This week’s episode see’s Lyra and the Gyptians arriving in Trollesund, the gateway to the North. Farder Coram wants to get word to the Witches, and a friend of his, in particular, Serafina Pekkala. Meanwhile Lyra’s skill with the Alethiometer begins to bear fruit, and it links her fate with that of Texan Aeronaut Lee Scoresby and his old friend Iorek Byrnison, an armoured, talking polar bear who has fallen on hard times.
As for the bad guys, well Mrs Coulter is in trouble with the Magisterium, or are they in trouble with her? We also get to meet Fra Pavel, the Magisterium’s chief reader of their own Alethiomoter, a man in demand from both Mrs Coulter and Lord Boreal.
Was it any good?
Well, it’s always going to be subjective, and it might well depend on how well you have enjoyed the series thus far, but this was my favorite episode of Season 1 to this point. Probably because this week we are introduced to two of my favorite characters in Lee Scoresby and Iorek Byrnison. Not only that, but I thought the levity and little moments of humor brought on between Lee Scoresby and Lyra were welcome before things start to take a darker turn I’ll guess in next week’s episode.

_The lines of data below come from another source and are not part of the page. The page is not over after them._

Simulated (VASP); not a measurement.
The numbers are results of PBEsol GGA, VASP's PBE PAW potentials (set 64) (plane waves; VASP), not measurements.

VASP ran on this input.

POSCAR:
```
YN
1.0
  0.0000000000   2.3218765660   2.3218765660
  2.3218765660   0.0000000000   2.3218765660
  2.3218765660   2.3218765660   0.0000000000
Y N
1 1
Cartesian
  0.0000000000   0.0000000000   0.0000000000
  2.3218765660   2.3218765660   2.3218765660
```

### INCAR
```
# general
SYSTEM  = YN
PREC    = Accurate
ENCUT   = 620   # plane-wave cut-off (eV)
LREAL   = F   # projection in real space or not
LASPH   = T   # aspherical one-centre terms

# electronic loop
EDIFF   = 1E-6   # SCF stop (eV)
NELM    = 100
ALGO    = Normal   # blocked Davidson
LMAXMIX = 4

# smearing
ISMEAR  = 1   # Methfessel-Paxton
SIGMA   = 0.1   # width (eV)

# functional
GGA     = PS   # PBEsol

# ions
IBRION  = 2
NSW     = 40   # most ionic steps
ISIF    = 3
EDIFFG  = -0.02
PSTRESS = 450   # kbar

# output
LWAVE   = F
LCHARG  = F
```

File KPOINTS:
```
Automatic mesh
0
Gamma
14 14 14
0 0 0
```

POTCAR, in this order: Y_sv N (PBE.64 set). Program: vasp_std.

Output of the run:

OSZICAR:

Trollesund feels exactly like Phillip Pullman described in his books, and whilst the exact story doesn’t always follow the books here, I feel like the very essence of this portion of the book is captured on film. As the weeks go on I admit I am rather enjoying the fact that we are getting little glimpses of the other side, i.e. the Magisterium and its agents. Again, there are some story beats mentioned here which work better chronologically, though we as the audience didn’t discover till a little later in the books. Namely that the Magisterium under Mrs Coulter has managed to side-line Iorek Byrnison so that she can manipulate the new king of the Panserbjorne, Iofur Raknison. I also really like the manipulation Coulter shows with the cardinals and senior figures in the Magisterium, and I love that it is completely different from the way Lord Boreal gets what he wants of the Magisterium.
Boreal is like a blunt object, no subtlety, but a serious threat, whereas Coulter cannot be like that, given that she is a woman living in a man’s world, far more so than our own. Coulter feels like a subtle version of Emperor Palpatine in Star Wars to me, the way she so skilfully manipulates power from those who have it, towards herself who will use it ruthlessly for her own means. If there is one thing this series has done really well so far it the depiction of the Magisterium and its hierarchy, as well as the many flaws in their system, and how small and limited they really are as people.
So, I mentioned to editor-in-chief Joseph ‘Jammer’ Medina (this is one of the few stories we both love), that the one character we had yet to see which worried me was Lee Scoresby. Having seen Lin-Manuel Miranda in a few things, I just wasn’t sure he was the right choice to play Lee Scoresby, the gun-toting Texan aeronaut. I needn’t have worried, I was completely sold in the 30-second introduction we got to Lee at the start of this episode, not to mention his Daemon Hester. The pair have a great relationship with one another, and I also loved the way they had Hester helping Lee in the barroom brawl. Miranda is excellent in the role of Lee and he has a sort of magical twinkle in his eye whenever he looks sideways at Lyra, you really believe this is a character who will come to love Lyra deeply and be willing to put everything on the line for her. I’m impressed so far.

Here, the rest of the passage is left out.